Thousands of Western citizens went to the Middle East to fight alongside the Islamic State of Iraq and al-Sham (ISIS) in Syria and Iraq. Now that the “caliphate” they helped build has collapsed, some are going home.
This has occasioned much hand-wringing in the West about how to respond to this. And that’s puzzling.
Western governments should have no trouble figuring out what to do citizens who have hacked off the heads of aid workers, committed mass rapes, pushed gay people off buildings or tried to erase the presence of religious minorities.
Killing them on the battlefield is one option. If they are captured, legally detaining them is another. And if these fighters do make it home, their home countries should prosecute them. (Unfortunately, an absurdly lax legislative approach in some European states makes it hard to prosecute, usually for jurisdictional or evidentiary reasons.)
What should not be an option is to treat the returning terrorists with ever-greater levels of tolerance. Yet that is the option a number of Europeans advocate.
Take Denmark. Its much-vaunted “Aarhus model” sees returnees from Syria essentially welcomed back without censure. Danish authorities treat returning fighters as naive youths. They may be offered public housing and counseling to help them readjust to life back in Denmark.

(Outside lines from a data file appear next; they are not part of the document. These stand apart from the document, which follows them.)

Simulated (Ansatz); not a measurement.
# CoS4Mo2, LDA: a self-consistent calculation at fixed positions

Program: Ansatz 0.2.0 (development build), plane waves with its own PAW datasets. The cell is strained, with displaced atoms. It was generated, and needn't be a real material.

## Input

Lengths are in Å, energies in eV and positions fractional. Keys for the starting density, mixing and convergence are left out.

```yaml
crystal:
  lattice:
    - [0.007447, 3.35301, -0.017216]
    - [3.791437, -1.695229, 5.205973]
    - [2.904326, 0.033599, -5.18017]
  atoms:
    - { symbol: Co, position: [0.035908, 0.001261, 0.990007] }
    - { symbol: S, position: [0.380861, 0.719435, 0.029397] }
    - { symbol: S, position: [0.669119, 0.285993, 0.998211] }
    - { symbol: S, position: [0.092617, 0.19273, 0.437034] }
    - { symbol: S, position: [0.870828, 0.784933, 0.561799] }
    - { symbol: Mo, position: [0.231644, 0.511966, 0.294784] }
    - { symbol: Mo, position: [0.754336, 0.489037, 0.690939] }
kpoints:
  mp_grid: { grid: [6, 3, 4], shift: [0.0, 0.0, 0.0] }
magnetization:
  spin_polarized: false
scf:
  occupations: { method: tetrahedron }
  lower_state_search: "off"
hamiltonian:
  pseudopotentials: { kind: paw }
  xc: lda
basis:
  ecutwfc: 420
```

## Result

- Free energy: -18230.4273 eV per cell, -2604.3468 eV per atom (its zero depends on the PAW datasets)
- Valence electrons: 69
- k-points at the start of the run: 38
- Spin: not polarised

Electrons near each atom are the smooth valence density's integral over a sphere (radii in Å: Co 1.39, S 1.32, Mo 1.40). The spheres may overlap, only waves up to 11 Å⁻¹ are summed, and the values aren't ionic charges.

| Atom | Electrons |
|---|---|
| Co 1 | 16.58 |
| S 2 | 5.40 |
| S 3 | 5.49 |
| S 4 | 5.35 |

Some EU officials, former spooks and academics are also pushing the idea that “disillusioned” returnees should serve as “countermessengers” against ISIS rather than be placed in prison. EU counterterrorism coordinator Gilles de Kerchove suggested that “some returnees who don’t have ‘blood on their hands’ are a strong credible voice for counternarrative purposes. They can explain … that they thought they were joining a nice idea of the caliphate but encountered people … being violent.”
Some of those advocating tolerance are quick to criticize governments’ tougher lines.
Certain governments have removed the citizenship of dual nationals fighting abroad in order to prevent their return.
This is a sensible measure designed to help prevent terrorist attacks in the West. Yet it has been castigated as building a pathway rather than a barrier to violence. One of the psychologists responsible for the Aarhus model said, “We’ll end up with nomadic young people having no other opportunity than criminality or violent destructiveness.”
Of course, one constituency laps up these arguments: the foreign fighters themselves. One recruit convicted in Kosovo of fighting in Syria says that rather than prison, “reintegration” is required. Another returnee, when asked about British plans to remove the passports from those fighting in Syria, told British TV that it would “only cause more problems. … They will only have more hatred in their hearts, and then they might take revenge.”
We should ignore such pleas.
It would be a grave mistake to forget that ISIS and its supporters have brought bloodshed around the world, subjugating Iraqis and Syrians and slaughtering innocents in New York, Paris, Berlin, Stockholm and countless other cities. And it would be just as big a mistake to forgive those who helped them along the way.
What is needed instead is an effective deterrent against foreign fighter travel. The convergence of foreign fighters that occurred in Syria was highly destructive — and nothing new.
That phenomenon is fast becoming the norm. To varying degrees, it also occurred in Bosnia, Afghanistan, Iraq and Somalia. European governments did not prosecute such travelers, so it will doubtless happen again — unless Western governments crack down on citizens who have joined terrorist groups.
Forgiveness, no jail, keeping your passport, council housing and the offer of counseling are hardly deterrents to foreign fighter travel. The prospect of spending the best part of your life in prison may not end up being much of a deterrent either, but it has a far better chance of working than some of the trendier alternatives.